The Blue Mosque

The colours, shapes and grand design of the ancient buildings of Turkey will always take our breath away. One particular building that stands out, right in the middle of Istanbul, is the Sultan Ahmed Mosque or commonly known as the Blue Mosque. This gorgeous architectural genius of a monument rests on the foundation and vaults of the Great Palace from the previous empire and was completed in 1616. Sultan Ahmed I built the moment during his reign of the empire and appointed Sedefhar Mehmet Ağa as the Royal Architect for the project. He has skilfully combined two centuries of architecture – Byzantine (elements inspired by the Hagia Sophia) and traditional Islamic, which to this day has strong historical and cultural significance and is still running as an active mosque.

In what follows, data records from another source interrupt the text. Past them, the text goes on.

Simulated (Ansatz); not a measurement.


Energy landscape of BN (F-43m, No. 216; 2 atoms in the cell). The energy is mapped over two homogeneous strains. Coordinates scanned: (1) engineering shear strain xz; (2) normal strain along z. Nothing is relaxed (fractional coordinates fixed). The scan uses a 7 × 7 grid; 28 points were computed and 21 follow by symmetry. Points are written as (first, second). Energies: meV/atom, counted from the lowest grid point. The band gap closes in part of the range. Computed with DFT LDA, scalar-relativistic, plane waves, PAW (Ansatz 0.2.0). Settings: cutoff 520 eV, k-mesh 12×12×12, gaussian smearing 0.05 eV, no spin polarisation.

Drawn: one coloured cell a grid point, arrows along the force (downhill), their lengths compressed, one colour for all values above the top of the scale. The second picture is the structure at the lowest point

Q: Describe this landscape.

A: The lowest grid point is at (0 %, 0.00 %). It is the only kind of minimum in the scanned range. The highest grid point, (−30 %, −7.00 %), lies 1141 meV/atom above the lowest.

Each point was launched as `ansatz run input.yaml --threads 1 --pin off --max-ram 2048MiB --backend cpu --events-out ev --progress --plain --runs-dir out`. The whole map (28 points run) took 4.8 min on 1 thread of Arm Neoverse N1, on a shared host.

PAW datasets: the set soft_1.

Image from Top 10 List Land.

The interior is what influences the name “Blue Mosque” as its tiles on the internal wall are the colour blue. Each of these are handmade ceramic tiles and there are 20,000 around every Pier on the lower level of the mosque. On the upper levels, the walls are adorned with blue paint framing 200 stained glass windows. The intricate details of both the tiles and the glass are astonishing – on the lower levels, the tiles feature more than 50 different tulip designs but as you look higher the design is noticeably more extravagant by including flowers, fruit and cypresses. Although natural light drifts through the stained glass windows, giant chandeliers (believed to contain ostrich eggs to keep spiders and therefore cobwebs away) effortlessly hanging from above provide extra light so all the eye catching details are easy to spot. Besides all the beautiful decorations, the Blue Mosque comprises of the key elements of any sort of mosque – the tomb of the founder, a madras (an educational institution) and a hospice (care that focuses on the palliation of a terminally ill).
Image from Aei Ideas.

The Blue Mosque exterior features a central dome surrounded by smaller secondary domes in a simple tier formation. The central dome, placed on four piers and supported by four semi-domes, is 33.6 meters in diameter and 43 meters high at its central point. The minarets, translated into ‘lighthouse’ are not only a visual cue for the Muslim community, but they are also used as a vantage point from which the call to prayer. The special feature about this mosque is that it has 6 minarets, the only one in Istanbul to do so. Another space built on the exterior is the courtyard –  consuming almost as much space as the mosque itself, it has public fountain in the centre and is framed by an impressive continuous vaulted arcade.

smells & bells organics
Image from Smells & Bells Organics.

The architect was aiming for the design to be overwhelming in size, majesty and splendour, and we think he has succeeded in exactly that!

*Please always be respectful when visiting religious and cultural sites. Everyone should have their shoulders and knees covered and women will also have to cover their head with a scarf. Be mindful when taking photos and keep your noise levels to a minimum.